Debezium Engine with Kafka

159 views

Skip to first unread message

Clemens Diebold

unread,

Jan 22, 2021, 4:06:36 AM1/22/21

to debezium

Hey everyone :)

I have some questions regarding the Debezium Engine:

I saw a few blog posts about Debezium Engine in combination with Spring Boot. Do you have further experiences if it works fine?

On a platform like Cloudfoundry, you typically have multiple instances running of a microservice. I know there are solutions e. g. to restrict the execution of a job to one instance. This should also work to run the engine only in one of the instances to avoid problems. However, are there also some built-in capabilities that solve this or is it may possible to parallelize the engine execution over multiple instances?

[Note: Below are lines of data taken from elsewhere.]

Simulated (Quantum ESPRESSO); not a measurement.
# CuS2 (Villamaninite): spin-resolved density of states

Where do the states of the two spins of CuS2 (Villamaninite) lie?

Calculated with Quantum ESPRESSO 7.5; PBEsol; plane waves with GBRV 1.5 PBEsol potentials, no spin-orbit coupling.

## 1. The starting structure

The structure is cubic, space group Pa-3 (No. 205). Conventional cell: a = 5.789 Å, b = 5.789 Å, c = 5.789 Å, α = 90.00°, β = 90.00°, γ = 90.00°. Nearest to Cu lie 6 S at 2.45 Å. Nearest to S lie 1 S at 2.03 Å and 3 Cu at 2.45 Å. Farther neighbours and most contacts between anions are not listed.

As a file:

I get to know Debezium coming from Kafka and would like to use it for the implementation of the outbox pattern. Unfortunately I have no Kafka Connect cluster available so I am searching for different options to run the Debezium Connector. I know the Debezium Engine is not made with the focus of sending events to Kafka but is it still possible? If yes, can I use the same transaction of the KafkaOffsetBackingStore to send my custom events for reaching the quality of the outbox pattern?

Are there other options to run the Debezium Connector without Connect Cluster? I read the Debezium Server is a standalone solution but only recommended for Kinesis and others but not Kafka.

Thanks a lot!

Clemens

Gunnar Morling

unread,

Jan 22, 2021, 4:34:58 AM1/22/21

to debezium

Hi Clemens,

Answers inline.

Best,

--Gunnar

deve...@clemensdiebold.de schrieb am Freitag, 22. Januar 2021 um 10:06:36 UTC+1:

Hey everyone :)

I have some questions regarding the Debezium Engine:

I saw a few blog posts about Debezium Engine in combination with Spring Boot. Do you have further experiences if it works fine?

I personally don't, but perhaps others here do. I would pretty much expect things to "just work (TM)". If you wanted to, you could e.g. set up a bean definition (or whatever the right term in Spring is), so to inject the embedded engine into other beans.

On a platform like Cloudfoundry, you typically have multiple instances running of a microservice. I know there are solutions e. g. to restrict the execution of a job to one instance. This should also work to run the engine only in one of the instances to avoid problems. However, are there also some built-in capabilities that solve this or is it may possible to parallelize the engine execution over multiple instances?

Ah, that's a very interesting point. Debezium doesn't have any built-in primitives for making sure only one instance of a set of of application instances runs the embedded engine. And I'd argue Debezium itself isn't the right place to implement that, as it is independent from any application stacks or platforms. So you should keep using what your stack or platform provides. That's the beauty of using Kafka, you'd this "for free" by means of setting up a consumer group.

In terms of parallelization, you can set up distinct filter configurations, so one connector instance captures tables A and B, and another instance C and D. Just keep in mind you're tailing the log multiple times, so there's a bit more work for the source database.

I get to know Debezium coming from Kafka and would like to use it for the implementation of the outbox pattern. Unfortunately I have no Kafka Connect cluster available so I am searching for different options to run the Debezium Connector. I know the Debezium Engine is not made with the focus of sending events to Kafka but is it still possible?

Yes, you have full flexibility in terms of what you do in the event handler method, so you could also send a message to Kafka.

If yes, can I use the same transaction of the KafkaOffsetBackingStore to send my custom events for reaching the quality of the outbox pattern?

Same transaction as what? Debezium reads from the TX log, there's no regular database TX involved here. Or do you mean transactions when writing to Kafka? If so, that's not something Debezium takes advantage of atm. Guarantees are "at least once" typically, i.e. offsets are committed in intervals, so after an unclean connector restart you may consume a few messages a second time.

Are there other options to run the Debezium Connector without Connect Cluster? I read the Debezium Server is a standalone solution but only recommended for Kinesis and others but not Kafka.

That would have been my next proposal: implementing an outbound adaptor for Debezium Server, akin to the ones for Kinesis, EventHubs etc. If you use MongoDB, keep in mind though you wouldn't be able to benefit from distributing tasks across multiple nodes, as it's the case with Kafka Connect.